Star Trek: What Are Little Girls Made Of?

Star Trek Opening TitlesWe start this episode, What Are Little Girls Made Of?,  on a mission to reunite nurse Chapel with her former fiancé, Roger Corby.  Ok, maybe the mission was to see if anyone was alive on planet Exo III where Corby had been, but circumstances worked out that they could bring Corby his former fiancée.  Sometimes things work out.  Sometimes they don’t.  Especially when nurse Chapel gets down to the planet and sees a far more gorgeous woman walking around in super-sexy attire.  Ok, if we look at the episode on the surface, it’s full of hilariously silly things.  But you can’t look just on the surface, because you’ll find very little.  You have to go beneath the surface of the planet Exo III to find the goods.  (Yes, I am repeating the name of the planet because it’s ironic.  Exo means outside.  On the outside, we see a barren planet.  Inside we see life. On the outside, we see a human being.  On the inside, we see wires and electrodes.  On the outside, we see a monstrously big alien.  On the inside, we see the Addam’s Family’s Lurch.  And as soon as Kirk and company beam down, he comes to ask … “you rang?!”  And we get the first redshirt death in the series.  The poor jerk is pushed down a bottomless pit.  The second one is suffocated or has his neck snapped.  No idea but the two Starfleet deaths have been at the hands of Lurch.  (I guess you could say, the butler did it!)  Anyway, that puts us at 414 crew since 12 died in Where No Man Has Gone Before.   No one has died since.  And now this marks the first two redshirts.  How will we recover?  (This is also the first time we learn that Kirk has a brother.  I had no memory of that from this episode!  It was a nice surprise!)

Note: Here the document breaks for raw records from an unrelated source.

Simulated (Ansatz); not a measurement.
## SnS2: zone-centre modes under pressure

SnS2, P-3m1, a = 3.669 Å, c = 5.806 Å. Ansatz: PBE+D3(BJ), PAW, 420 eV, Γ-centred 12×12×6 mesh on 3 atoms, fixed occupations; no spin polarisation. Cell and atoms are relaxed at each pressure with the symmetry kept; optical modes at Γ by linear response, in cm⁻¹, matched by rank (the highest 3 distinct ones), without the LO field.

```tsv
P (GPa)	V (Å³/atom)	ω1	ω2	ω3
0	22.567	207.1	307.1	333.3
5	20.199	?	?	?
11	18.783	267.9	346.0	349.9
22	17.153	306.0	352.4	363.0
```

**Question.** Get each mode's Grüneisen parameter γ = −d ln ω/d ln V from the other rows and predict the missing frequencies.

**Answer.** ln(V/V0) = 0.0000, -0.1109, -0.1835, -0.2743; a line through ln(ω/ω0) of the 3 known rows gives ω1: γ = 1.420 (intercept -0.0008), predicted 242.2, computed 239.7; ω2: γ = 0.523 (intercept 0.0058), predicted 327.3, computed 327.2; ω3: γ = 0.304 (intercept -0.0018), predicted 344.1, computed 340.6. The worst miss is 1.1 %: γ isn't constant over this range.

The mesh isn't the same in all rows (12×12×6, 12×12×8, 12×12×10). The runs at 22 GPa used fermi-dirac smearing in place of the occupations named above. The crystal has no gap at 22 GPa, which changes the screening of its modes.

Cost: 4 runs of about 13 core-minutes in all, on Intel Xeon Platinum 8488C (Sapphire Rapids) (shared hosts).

Ok, so moving on… there is some real comedy gold to be mined from this episode.  Let’s discuss my top ten (in no particular order, except for #1)

At number 10: Kirk’s first alien kiss.  This is only comical because he seems to think nothing of it.  He remains there, impassive. What he’s actually thinking is, “can I knock everyone in the room out and get back to Hottie McHotson before Lurch roughs me up again?”

#9: Kirk reprograms his own brain.  “Mind your own business Mr. Spock.  I’m sick of your half-breed interference.”  This was the best Kirk could do to let Spock know he was not acting himself?  Racial slurs??!!  And Spock’s reaction is priceless.  Give him time to walk down the corridor then stalk him.  (Don’t make Vulcans angry!)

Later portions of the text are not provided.